Let $A$ be a commutative ring with unity, and $S$ a regular multiplicative subset of $A$ containing $1$. I know that given $f \in A$, Spec $A_f$ corresponds to an open subscheme of Spec $A$. I was wondering does Spec $S^{-1}A$ also correspond to an open subscheme of Spec $A$ as well (for any multiplicative subset $S$)? Thank you!
PS I guess what I am curious is that: when I consider the subset of Spec $A$ that does not meet $S$, is it isomorphic to Spec $S^{-1}A$ as schemes?
By Bourbaki, Algèbre Commmutative, chapter II, paragraph 4, number 3, corollary of the proposition 13, the morphism of schemes $\textrm{Spec}(S^{-1} A)\to \textrm{Spec}(A)$ corresponding to the localisation map $A\to S^{-1} A$ induces an homeomorphism of $\textrm{Spec}(S^{-1} A)$ onto the subset of $\textrm{Spec}(A)$ consisting in points $x$ of $A$ such that $\mathfrak{p}_x \cap S = \varnothing$.
You can also see Grothendieck's Eléments de géométrie algébrique, I, corollaire 1.2.6. which results from the more general corollaire 1.2.4. Let me detail the latter.
corollaire 1.2.4. Let $\varphi : A' \to A$ a ring morphism such that each $f\in A$ can be written $f = h \varphi(f')$ for some $h\in A^{\times}$ and $f'\in A'$. Then on the spectra $\varphi$ induces an homeomorphism from $X = \textrm{Spec}(A)$ to its image.

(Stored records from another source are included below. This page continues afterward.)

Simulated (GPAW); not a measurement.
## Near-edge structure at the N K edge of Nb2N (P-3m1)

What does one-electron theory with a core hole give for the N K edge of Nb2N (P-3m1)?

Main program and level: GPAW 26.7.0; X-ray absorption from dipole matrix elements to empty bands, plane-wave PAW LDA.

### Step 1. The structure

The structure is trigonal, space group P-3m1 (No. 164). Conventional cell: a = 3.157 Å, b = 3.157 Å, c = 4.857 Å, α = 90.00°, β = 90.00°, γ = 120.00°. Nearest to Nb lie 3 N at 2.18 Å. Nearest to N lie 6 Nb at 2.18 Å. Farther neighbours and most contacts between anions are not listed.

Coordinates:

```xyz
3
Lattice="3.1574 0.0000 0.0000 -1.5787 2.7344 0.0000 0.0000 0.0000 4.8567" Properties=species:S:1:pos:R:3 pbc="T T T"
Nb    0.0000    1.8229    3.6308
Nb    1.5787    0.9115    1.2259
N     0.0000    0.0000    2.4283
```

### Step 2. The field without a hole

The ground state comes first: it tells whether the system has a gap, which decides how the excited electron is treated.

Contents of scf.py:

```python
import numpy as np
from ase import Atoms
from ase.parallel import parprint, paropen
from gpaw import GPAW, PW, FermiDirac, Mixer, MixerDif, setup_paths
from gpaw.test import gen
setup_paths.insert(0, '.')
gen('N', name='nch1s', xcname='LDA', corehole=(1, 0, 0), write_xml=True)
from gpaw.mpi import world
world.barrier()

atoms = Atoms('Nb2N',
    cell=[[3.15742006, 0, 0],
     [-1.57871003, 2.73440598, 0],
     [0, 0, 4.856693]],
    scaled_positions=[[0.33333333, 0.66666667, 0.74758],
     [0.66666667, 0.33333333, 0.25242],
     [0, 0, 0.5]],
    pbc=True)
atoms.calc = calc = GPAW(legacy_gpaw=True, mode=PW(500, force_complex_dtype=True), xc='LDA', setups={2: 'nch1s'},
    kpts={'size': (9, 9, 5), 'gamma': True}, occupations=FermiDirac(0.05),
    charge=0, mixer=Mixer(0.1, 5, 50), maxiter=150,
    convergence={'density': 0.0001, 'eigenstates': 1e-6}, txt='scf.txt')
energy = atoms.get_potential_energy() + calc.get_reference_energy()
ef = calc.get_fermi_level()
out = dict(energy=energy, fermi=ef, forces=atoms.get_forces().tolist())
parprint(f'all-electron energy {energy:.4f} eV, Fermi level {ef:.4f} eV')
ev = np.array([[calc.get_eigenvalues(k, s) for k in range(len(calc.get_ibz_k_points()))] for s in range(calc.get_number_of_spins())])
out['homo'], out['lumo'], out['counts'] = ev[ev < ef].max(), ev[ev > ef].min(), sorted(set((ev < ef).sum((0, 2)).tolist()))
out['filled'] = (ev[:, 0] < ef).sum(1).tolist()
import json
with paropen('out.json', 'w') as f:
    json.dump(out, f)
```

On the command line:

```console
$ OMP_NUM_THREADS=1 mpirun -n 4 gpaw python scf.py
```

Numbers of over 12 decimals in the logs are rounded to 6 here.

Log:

Proof. Let's show that for each $P\subseteq A$ we can find a $P'\subseteq A'$ such that $V(E) = V(\varphi(E'))$. As $X$ is a $T_0$ topological space this will imply that the induced map is injective and is an homeomorphism, thanks to fact that ${\psi}^{-1}(V(E')) = V(\varphi(E'))$ where $\psi$ is the scheme morphism induced by $\varphi$. But for any $f \in E$ just take any $f'\in A'$ such that $f = h \varphi(f')$ for some $h\in A^{\times}$ (possible by hypothesis) and take $E'$ the set of such $f'$'s. $\square$
Note that a surjective $\varphi$ satisfies the hypothesis of this corollary. And that the localisation map $A\to S^{-1} A$ also satisfies it, giving an answer to your question.